61. Memorandum from HM Inspectorate
I am replying to your letter dated 21 March
in which you ask specific questions relating to the work of Her
Majesty's Inspectorate of Constabulary.
Before answering your specific questions it
is perhaps worth putting the work of HMIC into context. Our purpose
statement is as below:
"To promote the efficiency and effectiveness
of policing in England, Wales and Northern Ireland through inspection
of police organisations and functions to ensure:
Agreed standards are achieved
Good practice is spread, and
Performance is improved.
Also to provide advice and support to the
tripartite partners (Home Secretary, police authorities and forces)
and play an important role in the development of future leaders."
We engage in four main types of inspection.
1. Routine force inspectiona rolling
programme of inspections to assess overall efficiency and effectiveness
2. BCU inspectionsassessing performance
and leadership at basic command unit level,
3. Best Value Review Inspections (BVRI)inspecting
police authorities' reviews of their services to the public, and
4. Thematic inspectionsvisits to
a small number of forces on a specific theme (eg police use of
firearms; investigation of rape; police integrity).
Our entire inspection regime is based on risk-assessment.
Forces to be visited in any of the four categories are selected
on a risk-based process, targeting the greatest effort where there
appears to be the greatest need for support or greatest likelihood
of finding good practice or lessons, which will be of greatest
use to the service as a whole.
With any of our regimes, the inspection is carried
out against a written inspection protocol, which clearly sets
out the areas to be examined and the standards expected of those
being inspected. Protocols are pre-circulated to forces and authorities
to provide a transparent and non-threatening method of inspection.
This also allows a measure of self-assessment and improvement
in advance of or in the absence of any specific inspection.
In our advisory role, HMIC has representatives
on all national ACPO (Association of Chief Police Officers) and
major Home Office committees. As these committees work to develop
new policy or practice or to incorporate new legislation, HMIC
plays a full role in advising the way forward. We also produce
specific commissioned papers on individual subject areas for Ministers,
In response to your specific questions I would
report as follows:
1. Does compliance with human rights
form one of the criteria by reference to which you assess the
performance of the public authorities with which you deal?
Assessment of human rights from a number of
perspectives occurs within most of our inspections, albeit not
necessarily explicitly. The inspection process is guided by the
use of protocols, many of which cover processes and functions
where there are human rights issues. For example there are protocols
covering covert policing methods, complaints and discipline, public
order management, police use of firearms, custody/prisoner handling
to cite just a few. The protocols, when developed, were drawn
up with human rights and equal opportunities requirements in mind.

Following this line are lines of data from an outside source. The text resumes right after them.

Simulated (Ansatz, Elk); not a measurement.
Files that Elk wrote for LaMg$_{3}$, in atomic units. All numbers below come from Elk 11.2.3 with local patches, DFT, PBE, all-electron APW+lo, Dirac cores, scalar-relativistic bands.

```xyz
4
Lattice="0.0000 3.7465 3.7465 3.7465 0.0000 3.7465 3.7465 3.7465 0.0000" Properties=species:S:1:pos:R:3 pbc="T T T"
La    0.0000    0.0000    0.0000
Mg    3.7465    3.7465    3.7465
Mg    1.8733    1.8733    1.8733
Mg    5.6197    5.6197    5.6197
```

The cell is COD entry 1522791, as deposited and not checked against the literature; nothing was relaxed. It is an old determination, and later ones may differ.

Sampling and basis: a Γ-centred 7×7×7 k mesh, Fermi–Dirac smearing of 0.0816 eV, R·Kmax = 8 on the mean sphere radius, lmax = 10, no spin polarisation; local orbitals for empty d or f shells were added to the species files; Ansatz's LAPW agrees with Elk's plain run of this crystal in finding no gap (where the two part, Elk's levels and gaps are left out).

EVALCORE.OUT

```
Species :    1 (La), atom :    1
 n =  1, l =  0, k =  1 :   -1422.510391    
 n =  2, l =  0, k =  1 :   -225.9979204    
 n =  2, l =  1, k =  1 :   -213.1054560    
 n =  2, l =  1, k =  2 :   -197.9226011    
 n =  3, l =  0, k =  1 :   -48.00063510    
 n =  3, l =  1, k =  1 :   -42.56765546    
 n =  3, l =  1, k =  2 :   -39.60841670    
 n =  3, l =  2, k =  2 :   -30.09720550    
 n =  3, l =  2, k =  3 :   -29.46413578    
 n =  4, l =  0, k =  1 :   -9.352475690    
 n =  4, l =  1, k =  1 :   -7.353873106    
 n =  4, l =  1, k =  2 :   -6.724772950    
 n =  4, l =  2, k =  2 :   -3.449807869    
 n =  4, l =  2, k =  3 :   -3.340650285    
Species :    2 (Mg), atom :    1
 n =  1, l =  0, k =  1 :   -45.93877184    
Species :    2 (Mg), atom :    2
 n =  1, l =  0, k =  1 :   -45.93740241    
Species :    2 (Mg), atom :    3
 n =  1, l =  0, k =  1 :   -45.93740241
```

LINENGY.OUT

2. Does the establishment of a culture
of human rights, including recognition among staff of the administrative
and public service benefits of establishing a human rights culture,
form one of the criteria by which you assess the performance of
the public authorities with which you deal?
Yes. For example, under the BCU Inspection process
there is a category of questions within the protocols that cover
culture and leadership, diversity and human resources. Issues
relating to human rights, eg use of stop and search powers, may
well be discussed with the BCU command team both formally and
informally and may be commented on in any subsequent report or
be the subject of a recommendation.
3. If Yes to Question 1 or 2, please
explain the way in which your inspection of a public authority
establishes and takes account of relevant matters.
Inspections of police forces and BCUs, or Best
Value reviews and thematic inspections are the subject of published
reports. Progress on the action plan that is developed by a BCU
in response to the recommendations in an inspection report is
monitored by HMIC. Similarly, recommendations made in thematics
or Police Act inspections will become the subject of a force action
plan that HMIC monitor through their annual assessment of forces.
In addition, inspections will often require us to scrutinise policy
documents and operating procedures, and whether they are human
rights compliant would be an area we would explore.
4. Do you maintain records of the performance
of the public authorities with which you deal in (a) complying
with human rights requirements and/or (b) establishing a human
rights culture within their organisations?
Most of our inspections are published, in the
public domain and are readily available through the HMIC website.
In any inspection a large amount of information is collected,
not all of which would necessarily be included in any report.
However, serious breaches are likely to be included.
5. Do you offer advice and guidance about
(a) compliance with human rights and (b) establishing a culture
of human rights?
Yes, for example, advice and guidance is given
regarding the Race Relations (Amendment) Act 2000. We advise forces
to proof all their policies and procedures to make sure they comply
6. If Yes to the above do you offer advice
(a) proactively or only in response to a request or (b) continuously
or only at the time of periodic inspections?
Staff officers and HMIs may discuss HRA issues
during inspections and during liaison visits to forces. Similarly
forces may ring HMIC for advice. The sheer amount of inspection
activity means that all forces are subject to regular and intensive
inspections across a wide range of functions, many of which may
have human rights implications. We do not engage in very much
proactive work in this area outside of inspections and ACPO and
Home Office committees.
7. If you do not (a) currently use human
rights as an assessment criteria or (b) offer advice on human
rights do you plan to in future?
HMIC inspect for efficiency and effectiveness
of the police service by means of regular and robust inspection
activity. Human rights issues will be relevant in many areas,
eg covert policing or use of firearms. There is no specific protocol
on human rights but it could easily be developed.